Keno in Finland
Mikko Aittola
maittola at snakemail.hut.fi
Sun Nov 12 20:50:58 CET 1995
Hi folks!
I met Don thursday here in Finland. He looked fine and was really
enjoying (I mean, IF human being actually can enjoy giving a BIG number
of autographs to fans) himself, considering the sign-here-situation.
Because of long lines we had a veeery tiny two-minute conversation, but
on the other hand, I already knew quite a bit of him, thanks to this
mailing-list, so I didn't have much to ask. Anyway it was great to see
him in pure Flesh&Blood(tm).
Before me there was this guy who had Finnish Donald Duck with Don's
'birthday' story in it, and Don immediately noticed that he didn't have
that issue. (So Mike, did you have a chance to give the issues you
collected to Don?)
Saturday I was attending the convention. The editors of Aku Ankka mainly
asked Don the questions I already knew ansewers of, so there wasn't
anything 'special' (for ME) there. After the interview it was: signing time!

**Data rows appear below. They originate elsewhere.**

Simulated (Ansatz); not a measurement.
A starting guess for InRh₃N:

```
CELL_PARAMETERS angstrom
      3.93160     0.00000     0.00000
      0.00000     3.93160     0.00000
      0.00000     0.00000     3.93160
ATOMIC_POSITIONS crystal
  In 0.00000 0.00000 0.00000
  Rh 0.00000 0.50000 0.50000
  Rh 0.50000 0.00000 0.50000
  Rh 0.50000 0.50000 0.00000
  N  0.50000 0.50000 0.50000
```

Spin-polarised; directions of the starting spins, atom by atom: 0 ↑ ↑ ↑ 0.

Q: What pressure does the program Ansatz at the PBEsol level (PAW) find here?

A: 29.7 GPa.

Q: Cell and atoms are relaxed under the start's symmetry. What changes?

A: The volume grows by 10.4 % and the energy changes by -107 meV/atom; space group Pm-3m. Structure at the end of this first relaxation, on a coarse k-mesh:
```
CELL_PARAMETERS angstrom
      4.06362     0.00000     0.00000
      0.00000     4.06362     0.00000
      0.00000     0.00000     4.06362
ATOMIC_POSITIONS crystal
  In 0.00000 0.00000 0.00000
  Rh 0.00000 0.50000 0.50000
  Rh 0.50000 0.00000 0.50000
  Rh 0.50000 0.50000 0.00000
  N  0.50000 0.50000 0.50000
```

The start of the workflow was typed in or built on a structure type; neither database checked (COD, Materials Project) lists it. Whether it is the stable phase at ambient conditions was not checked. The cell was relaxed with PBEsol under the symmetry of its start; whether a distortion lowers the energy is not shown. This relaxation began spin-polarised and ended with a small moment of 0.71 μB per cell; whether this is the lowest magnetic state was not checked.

For me it was home and sleep.
Sunday morning Don demonstrated his drawing style to the audience.
I had already figured (according to this list) that Don's
drawing style is really weird, but I didn't think it could
be THAT weird. I think it really is true that NOBODY draws comics
the way he does. I was amazedtoshock. After the 'demo' he moved forward
to start, yep, you guessed it, autographing...
I already had one signed book from thursday so I went to local comic-
shop's gallery. I was pleasantly surprised to see that the collection
of original Don Rosa art that was brought to here was a very wide
collection indeed. Gallery's walls were filled with (about) 50-pages
(That's 100 half-pages!) of story-art plus 15 covers. For example
'The King of the Klondike' was entirely there.
I must say that if meeting Don Rosa was a great thing then
seeing his original art was a great great thing. The pages were really
good-looking. Magnificent stuff. I have always thought that because the
comic-book pages are always smaller than the original art, that it helps
to hide some flaws in the original art. But in Don's case the original
pages are really 'ready' looking. Imagine the amount of detail! (Don't
even try to understand the amount of work needed to draw these pages.)
(For example, I think Carl Barks' art looks better in comic-book sized
format than in bigger album-sized format, due to the lack of tiny details.
And that is perfectly ok, cause Barks created the art for comic-book
size format.) I am very sure that Lo$ does look even better in 'Giant'-
sized format.
And somehow the lack of colours (that's no-colours-at-all in
English) didn't matter much. Don's art looks fine in plain B&W.
I wish I could buy even one of the pages, but as we all know,
"The Evil Imperium" takes care that doesn't happen.